It’s just not relevant anymore.

Cincinnati Reds v St. Louis Cardinals Set Number: X71762 TK1

We all remember the days of watching AJ Hawk dominate the Big Ten; of Ray Lewis and Bryan Urlacher providing a game-changing presence in the middle of the defense; of Dick Butkus doing it all to solidify the Chicago Bears’ identity as one of the greatest defensive teams of all time.

But where are those players now? Yes, the neck roll has gone out of fashion like the long, loose-sleeved jerseys Peyton Manning carried into retirement. And NFL teams are no longer willing to spend draft picks nor cap space on the likes of the huge, strong linebackers of yore.

Sure, this revelation might be sad for fans of a program like Ohio State, which has a legacy for producing outstanding players at the linebacker position. Ryan Shazier (2014) and Darron Lee (2016) were the only two Ohio State linebackers taken in the first round in the last decade.

In all, the Buckeyes have had 11 first-round draft picks at linebacker, including Tom Cousineau, who went No. 1 overall to the Buffalo Bills in 1979. Most recently, Pete Werner went to the New Orleans Saints in the second round of the 2021 NFL Draft, while teammate Baron Browning went in the third round to the Denver Broncos.

There can be little argument that, at Ohio State, the linebacker position has lost a little steam in recent years. While there have been sparks like the aforementioned Shazier and Lee, along with Raekwon McMillan, the best athletes, particularly on defense, have been on the line and in the defensive backfield.

But it’s not a trend that’s confined to Ohio State. In the last decade, the top defensive players in both the NFL Draft and high school recruiting are defensive linemen — in particular defensive ends. Teams that have remained invested in the linebacker position are unable to defend the middle of the field against a modern offensive attack. For the Buckeyes, the transition started by the mid-2000s. Remember how slow Ohio State’s defense looked against Florida in the 2006 national title game? Keeping up with SEC speed was a real need that shifted defensive philosophies to favor more versatile, athletic and speedy defenders over heavy hitters.

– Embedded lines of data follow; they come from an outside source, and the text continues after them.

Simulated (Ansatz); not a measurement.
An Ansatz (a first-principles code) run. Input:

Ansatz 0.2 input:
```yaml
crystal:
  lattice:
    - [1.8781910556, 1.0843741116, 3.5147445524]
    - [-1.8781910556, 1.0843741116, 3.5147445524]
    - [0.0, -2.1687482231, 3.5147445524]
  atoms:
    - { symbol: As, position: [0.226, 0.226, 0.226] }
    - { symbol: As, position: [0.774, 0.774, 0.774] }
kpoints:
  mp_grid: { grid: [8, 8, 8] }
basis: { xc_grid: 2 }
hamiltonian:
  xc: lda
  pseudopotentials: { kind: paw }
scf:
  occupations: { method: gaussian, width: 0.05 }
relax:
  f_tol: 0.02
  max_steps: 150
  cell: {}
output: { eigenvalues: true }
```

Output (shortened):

The impact has become real when it comes to NFL salaries. Only Khalil Mack makes more than $20M annually, and Mack, at outside linebacker, often plays a mixed role as a defensive end. Of the 10 highest-paid defensive players in the NFL, only one is a linebacker. Most are defensive ends. The last linebacker to win NFL Defensive Player of the Year was Luke Kuechly in 2013 (Mack was listed as a defensive end for his victory).

Three linebackers went in the first round of the 2021 NFL Draft. Four went in 2020. Isaiah Simmons, who went eighth overall in 2020, is credited for his versatility, while Micah Parsons, similarly, is recognized for his strength as a pass rusher. In other words, they are less the traditional linebacker, and more along the lines of a player like Mack.

Why the shift? The game of football has evolved. Player safety is now (and yet, somehow was not always) a major priority for the league which is impacting the personnel that teams choose to draft and pay at the highest level. Those players are no longer sizeable, hard-hitting linebackers who stop opposing players dead in their tracks, but rather slimmer, speedier players who can contain and tackle perhaps with less pizazz but no less effectively — and in ways that don’t get flagged by NFL refs.

But the game has also changed in other ways. The running game has slowly been fading, paling in importance to bg-armed quarterbacks and speedy, elusive receivers. Slot receivers like Tyreek Hill require equally athletic players to even have a prayer of covering them. As a result, similar to the above, there is less value for big players who can play smash mouth football. The game has changed to favor speed, and we’ve seen a shift in who the defenders are who can cover speed.

The decline of the running back is also a contributing factor. There’s a reason the Cleveland Browns were justly ridiculed for drafting Trent Richardson No. 3-overall in the 2012 NFL Draft. Not only is the lifetime of an NFL running back short, but there are a heck of a lot fewer than 32 elite backs in the NFL. Teams do not invest in running backs because there are so few literal game-altering backs in the league (Derrick Henry comes to mind). So wouldn’t it make sense that the defenders who go up against them would meet a similar fate?

In the modern game, linebackers are ineffective against the pass. Unless they are speedy and able to line up as a pass rusher a la Mack, they are not likely to drop back in coverage effectively against quick slot receivers. The mix of players that can contain — such as a strong defensive line with quick, pass rushing defensive ends lined up ahead of a set of defensive backs that can cover complex routes — is a priority over individually great tacklers.

What does that mean for the middle of the field? More teams are moving toward a zone defense which, when executed well, allows greater flexibility on a given play and a better matching of coverage options (though stopping the run/pass option can be more challenging). When it comes to gaining a competitive advantage, college programs that can develop these players who can stop modern offenses will win out.

Unfortunately, the traditional linebackers of yore are not these players. In today’s average defensive scheme, linebackers are like sitting ducks in the defensive back seven. Teams have adjusted their offensive schemes to be able to exploit traditional 4 - 3 defense, so opponents would do better to have speedier, shiftier players covering the middle of the field.

It was sad when fullbacks went out of vogue, too. That’s why it was such a fun anomaly when Peyton Hillis had that one good season and made the cover of Madden. However, like the fullback position, linebackers don’t have as much of a place in the modern game.